Why You Should Spoil The Endgame
By Seneca Rōka
Francis Ford Coppola’s Godfather ends with protagonist Michael Corleone orchestrating the murder of all his rivals as he stands at the alter of his nephew’s baptism, thereafter consolidating his power as the new “Godfather” of New York’s criminal underworld.
Oh, spoiler alert. I’m sure you must be furious if you haven’t already seen Coppola’s gangster masterpiece. Then again, everyone who has watched The Godfather already knows that it’s unspoilable. In fact, many say their enjoyment of the film only grows with each repeat viewing. The same cannot be said for today’s typical blockbuster.
When was the last time you rewatched the original Iron Man? What about the first Avenger’s film? Did you even bother buying a second ticket to Marvel’s first major movie starring a superhero of color, 2008’s groundbreaking The Incredible Hulk? Let’s be honest, unless you’re a child and easily distracted by bright colors and loud noises, the answer is probably ‘no’.
To be blunt: good films don’t need spoiler warnings, their value only increases with repeated viewing. In contrast, the impact of the typical Marvel movie dies faster than Iron Man at the end of Avengers: Endgame.
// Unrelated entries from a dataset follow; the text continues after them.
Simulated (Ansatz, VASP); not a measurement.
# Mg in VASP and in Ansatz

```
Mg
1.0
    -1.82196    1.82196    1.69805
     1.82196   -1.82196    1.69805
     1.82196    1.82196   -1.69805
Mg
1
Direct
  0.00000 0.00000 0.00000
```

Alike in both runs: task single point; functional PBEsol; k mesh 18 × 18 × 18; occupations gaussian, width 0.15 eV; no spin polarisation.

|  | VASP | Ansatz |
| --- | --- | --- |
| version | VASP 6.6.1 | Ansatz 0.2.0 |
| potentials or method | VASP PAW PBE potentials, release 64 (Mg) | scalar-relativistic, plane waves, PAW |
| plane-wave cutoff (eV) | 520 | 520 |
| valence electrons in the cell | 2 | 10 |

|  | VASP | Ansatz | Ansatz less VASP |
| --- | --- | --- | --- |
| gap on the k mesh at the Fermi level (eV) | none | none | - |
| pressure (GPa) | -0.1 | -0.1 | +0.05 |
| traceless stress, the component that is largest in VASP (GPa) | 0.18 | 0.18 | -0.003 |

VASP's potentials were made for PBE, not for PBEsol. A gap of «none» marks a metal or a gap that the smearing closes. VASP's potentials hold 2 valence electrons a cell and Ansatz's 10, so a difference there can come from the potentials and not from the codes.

I remember being dragged to the theater to see Part One of Infinity War by my semi-normie friend last April, and within the first twenty minutes he nudged my shoulder and whispered “why are Thor and Loki on that spaceship?”
“That’s where they ended up after Asgard blew up.” I whispered back.
“Which movie was that?” He asked.
It was Thor: Ragnorok, which also happened to be the last movie he dragged me into watching with him. In Disney’s defense; my friend is mildly retarded. In my friend’s defense; the films manufactured under the Disney umbrella are single-use, disposable junk food flicks with a shelf life of about three months, at most, and this pernicious modern taboo against spoiling their endings serves little more than to mask the empty calories they really are. No wonder the people to who consume these hollow features tend to be overweight, apathetic losers. Just like Thor after he cut off Thanos’ head in the first act of Avengers: Endgame.
For those of us who care about our culture and wish to see it thrive in a healthy manner, it’s time to take drastic measures. It’s time to employ asymmetric aesthetic warfare tactics against pop cultural totalitarianism in general and the hegemonic Disney sacred cow in particular: we need to spoil the Endgame.
By sabotaging the novelty of these films, we can strike at the very heart of the Big Mouse and its desperate social media marketing. Sadly, there will be casualties in this fight for a better pop culture: Our normie friends may avoid us on movie nights, and our boomer parents will see this as another example of our rampant entitlement. However, sometimes we have to make sacrifices to get the job done, just like when Hawkeye watched Black Widow jump to her death to get the Soul Stone in Avengers: Endgame.